Gary Hustwit made the biggest design geek film of recent memory: Helvetica. Now he’s gearing up for a follow up that casts its net a little wider; Objectified will look at the objects we own, the humans who design them, and how we’re all intertwined.
We sat down with Gary in a rustic email client overlooking a limpet field of packets to ask him about filming the documentary and how it’s changed his own relationship with his objects.
Let’s look back a little. How has object ownership changed in the last few decades?
30 or 40 years ago consumers put more thought into every purchase, took better care of their manufactured objects, and repaired them when they were broken. Who repairs their DVD player now? Come to think of it, who even buys a new DVD player now? We’ve had a totally new technology like DVD go from introduction, to being in almost every home in the country, to being practically obsolete, in just ten years. And obviously the concept of owning media in the form of tangible objects (CDs, DVDs) has completely changed. But lately people are consuming less, whether for economic reasons or environmental ones. Personally, I just feel like I don’t really need so much stuff, and the objects that I do have should be really meaningful.
Is there a way to rectify the problem of owning items, especially gadgets and consumer electronics, that by the nature of progress must continually be upgraded?
I thought the original iPhone was a step in the right direction, since it was screen-based and the software could just be upgraded. But then a year later, hello, here’s the 3G iPhone. I still have my 1st generation model. But I used to have a cell phone, a digital camera, a Palm Pilot, a portable hard drive…so instead of five or six gadgets needing constant upgrading, at least now I just have one. So that type of convergence or dematerialization will continue to evolve.
Did it feel to you in your interviews that the designers are isolated from the real world use of the products?Not at all. Most of them have fairly normal lives and have the same frustrations as the average consumer when something they buy is not designed well. For instance Marc Newson recently became a father, and we had a really funny conversation about how poorly most baby products are designed. So maybe in the future we’ll see Newson-designed pacifiers and strollers…
Did Helvetica get you entree with any of these designers?
It was certainly easier, since a lot of the designers had seen the film. When I was pitching Helvetica, there was a plenty of head scratching while I described the sort of film I wanted to make. This time I just sent people the DVD of Helvetica, and at least they had an idea of what I do.

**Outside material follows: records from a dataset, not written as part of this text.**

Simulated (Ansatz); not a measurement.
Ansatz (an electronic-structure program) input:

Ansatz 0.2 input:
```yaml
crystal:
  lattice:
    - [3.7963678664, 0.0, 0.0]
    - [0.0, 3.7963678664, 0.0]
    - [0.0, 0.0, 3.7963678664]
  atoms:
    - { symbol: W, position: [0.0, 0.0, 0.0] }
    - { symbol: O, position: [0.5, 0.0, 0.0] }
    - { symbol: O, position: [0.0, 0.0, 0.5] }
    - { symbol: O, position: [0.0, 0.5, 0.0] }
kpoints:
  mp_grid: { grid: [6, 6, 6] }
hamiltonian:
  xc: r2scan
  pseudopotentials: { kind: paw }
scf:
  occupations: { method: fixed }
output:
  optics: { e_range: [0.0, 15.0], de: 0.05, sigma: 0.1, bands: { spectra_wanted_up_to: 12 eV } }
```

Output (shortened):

But there were a few areas where this film was much more difficult to make. Graphic design is a lot less secretive; I think most influential designers know that the style of their work will be copied once it’s released, so they’re not so covert about their process. Product designers are dealing with patents, trade secrets, client confidentiality agreements. At almost every studio we went to, assistants were running around trying to hide certain things or cover up projects before our cameras started rolling.
How long have you been working on the film? When will it be out?
It’s been a year and a half now, which is about the same time it took to make Helvetica. Six months of research and pre-production, six months of filming, and six months of editing. The editing is really the hardest part of the process, because in a film like this there’s no set “story”…the themes and narrative arc of the film come out of the conversations I have with the designers. So we end up in the editing room with like 75 hours of footage, and try to narrow it down to 75 minutes.
How did working on the film affect your personal interaction with the things you already own?
It’s definitely made me think more about the objects I own, and the decision making process I go through when I’m buying new things.
If I buy a chair now, I have to say to myself, Will I keep this chair the rest of my life? Is this something I won’t get bored with? I don’t mind spending more for an object if it’s the highest quality, and if I think it’s going to last. Obviously that’s harder with gadgets and tech items, but for everything else in my life, I’m approaching consumption differently. I want to simplify my life, which includes all the stuff around me. It’s not that I want to stop buying things altogether, I just want to streamline my lifestyle.
Maybe that’s just me. But at several times during the making of the film, I’ve wanted to get rid of all my possessions.
How is object design better than it once was?
Overall, I think it’s less frivolous. There are a lot of designers out there who will turn down work if they don’t see a real need for the product, and I think that’s an interesting development. In the midst of an economic downturn that’s a much harder line for designers to take though. But in general there’s much more thought put into the design of all these objects, and especially into the materials. I don’t think Charles and Ray Eames were thinking about whether fiberglass was bad for us or the environment in the 1950s; they were looking at the materials they had access to, and coming up with the best way of designing with those materials. That’s all changed now, of course.
On which designer or company should we be keeping the sharpest eye?
All of them! I really think designers are going to save our asses and turn this economic situation around. When the economy is tanking, companies need to put more thought into redesigning their systems and products from top to bottom. If a designer can come up with a way to make my product with 25% less material, that’s a huge savings if I’m making millions of products. Better design makes that product less expensive to the consumer, more profitable for the company, and it’ll use less material resources. So we need to design our way out of this depression!